December 18th, 2017
Late Friday, the public got its first look at the Tax Cuts and Jobs Act. The 500-plus page bill is the product of separate House and Senate bills that were reconciled in conference. Congressional Republicans appear to have sufficient votes to pass the reconciled bill in both chambers and deliver it to President Trump’s desk this week.
If signed into law, the bill will make significant changes in the Internal Revenue Code with respect to corporations, businesses, and individuals. There also are a small number of provisions that will affect employee benefit plans. This article outlines the items of particular interest to employers that sponsor health and welfare benefits or retirement and savings plans.
Health and Welfare Benefits
Group health benefits, often considered the primary and most valuable benefit provided by employers, are not affected by the bill. Requirements that were added several years ago by the Affordable Care Act (ACA), including the so-called employer mandate and employer reporting requirements, will continue to apply. There also are no changes with respect to health flexible spending accounts (HFSAs), health reimbursement arrangements (HRAs), or health savings accounts (HSAs).
Current tax laws for group life and accident insurance and short- and long-term disability benefits also continue unchanged.
The original House bill would have affected the preferred tax treatment of adoption assistance benefits and educational assistance plans. The final bill, however, preserves the current treatment.
Dependent care assistance plans, including dependent FSAs, also escaped changes in the final bill. For individual income tax purposes, the federal child care tax credit will be expanded somewhat, so some employees will want to take another look at whether their employer’s FSA, or the federal credit, will offer the greater benefit.
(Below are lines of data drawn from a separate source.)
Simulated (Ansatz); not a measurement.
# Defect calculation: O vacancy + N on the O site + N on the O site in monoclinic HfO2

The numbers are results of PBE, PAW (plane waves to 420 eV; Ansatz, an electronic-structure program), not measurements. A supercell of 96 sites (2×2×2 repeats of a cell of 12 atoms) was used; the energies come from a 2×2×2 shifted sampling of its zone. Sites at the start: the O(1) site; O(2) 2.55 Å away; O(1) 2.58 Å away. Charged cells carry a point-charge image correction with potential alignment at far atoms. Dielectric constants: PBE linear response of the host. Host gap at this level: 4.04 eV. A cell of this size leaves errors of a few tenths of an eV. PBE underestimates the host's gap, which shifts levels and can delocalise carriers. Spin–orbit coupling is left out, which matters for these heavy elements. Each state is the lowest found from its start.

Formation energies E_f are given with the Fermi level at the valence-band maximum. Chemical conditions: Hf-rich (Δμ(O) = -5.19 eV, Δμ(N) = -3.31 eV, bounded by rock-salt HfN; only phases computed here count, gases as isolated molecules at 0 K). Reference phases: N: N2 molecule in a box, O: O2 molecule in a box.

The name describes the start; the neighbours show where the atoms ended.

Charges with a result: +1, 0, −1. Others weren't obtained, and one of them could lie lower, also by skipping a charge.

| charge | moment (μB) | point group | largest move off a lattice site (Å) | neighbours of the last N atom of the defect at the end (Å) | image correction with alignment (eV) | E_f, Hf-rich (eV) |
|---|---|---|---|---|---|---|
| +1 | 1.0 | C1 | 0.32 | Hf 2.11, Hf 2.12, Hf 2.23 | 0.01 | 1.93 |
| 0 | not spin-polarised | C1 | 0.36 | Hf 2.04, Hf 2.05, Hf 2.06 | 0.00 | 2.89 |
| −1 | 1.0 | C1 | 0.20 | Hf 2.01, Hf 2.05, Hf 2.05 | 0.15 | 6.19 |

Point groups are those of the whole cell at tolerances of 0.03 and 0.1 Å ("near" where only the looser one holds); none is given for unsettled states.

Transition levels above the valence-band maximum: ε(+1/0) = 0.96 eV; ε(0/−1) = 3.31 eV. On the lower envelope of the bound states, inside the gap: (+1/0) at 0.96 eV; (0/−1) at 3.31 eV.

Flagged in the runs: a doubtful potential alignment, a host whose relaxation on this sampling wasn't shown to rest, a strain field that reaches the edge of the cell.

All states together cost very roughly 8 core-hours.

Qualified transportation benefits, often referred to as commuter benefits, are affected by the new bill. For tax years 2018 through 2025, the bill repeals current law that allows employees to exclude bicycle commuting expenses from their gross income. Employees will continue to be able to exclude qualified parking and transit benefits from their income, but employers will lose the ability to deduct their costs for these benefits.
Retirement and Savings Programs
While early House proposals targeted retirement plan contribution limits, employer-sponsored retirement plans were generally unscathed in conference. Therefore, in 2018 employee contributions to 401(k), 403(b), most 457 plans, and the federal government’s Thrift Savings Plan remain capped at $18,500 ($24,500 for those age 50 or older). Roth and Traditional IRA limits in 2018 are capped at $5,500 ($6,500 for those age 50 or older).
The most notable change for tax favored employer-sponsored retirement plans relates to loan offsets. Under current law, if an employee receives a loan from the retirement plan and either the plan terminates or the employee terminates employment, then the employee’s obligation to repay the loan is accelerated and the employee must either repay the outstanding balance on the loan or roll the outstanding balance into another eligible retirement plan within 60 days to avoid tax liability for loan offset.
Under the bill, if the plan terminates or an employee fails to meet the repayment terms of the loan because they sever employment, then time period within which a loan offset can be rolled over tax-free to another eligible retirement plan is extended from 60 days to the employee’s due date (including extensions) for filing federal income taxes for the tax year in which the plan loan offset occurs. This provision takes effect for plan loan offset amounts treated as distributed in taxable years beginning after December 31, 2017.
Additionally, the tax plan provides more relief for employees impacted by natural disasters occurring in the 2016 or 2017 tax years. The natural disaster had to occur in an area declared as a disaster area by the president and the casualty damage (exceeding $500) must have resulted from that disaster. In such cases, employees who received a distribution from their eligible retirement plan (including a 401(k) plan, 457(b) plan or an IRA) may recontribute the funds to an eligible retirement plan to which a rollover can be made within three years after the date on which the distribution was received to avoid the money being included as income.
For this to apply to employees, employers will need to make retroactive plan amendments on or before the last day of the first plan year beginning after December 31, 2018 (December 31, 2020 for governmental plans) or a later date prescribed by the Secretary of the Treasury. The amendment is retroactively effective if it applies retroactively for the applicable period and the plan is operated in accordance with the amendment during that period. Therefore, amendments should reflect their operations during that time period. Employers are encouraged to work with employee benefits counsel to address any retroactive plan amendments.
Although early versions of tax reform bills would have affected several types of employee benefits, the final bill makes very few changes and those changes are fairly modest. Employers and their advisors will want to pay particular attention to issues affecting commuter benefits, loan provisions under 401(k) and similar plans, and tax relief for retirement/savings plan participants who were impacted by natural disasters in the past two years.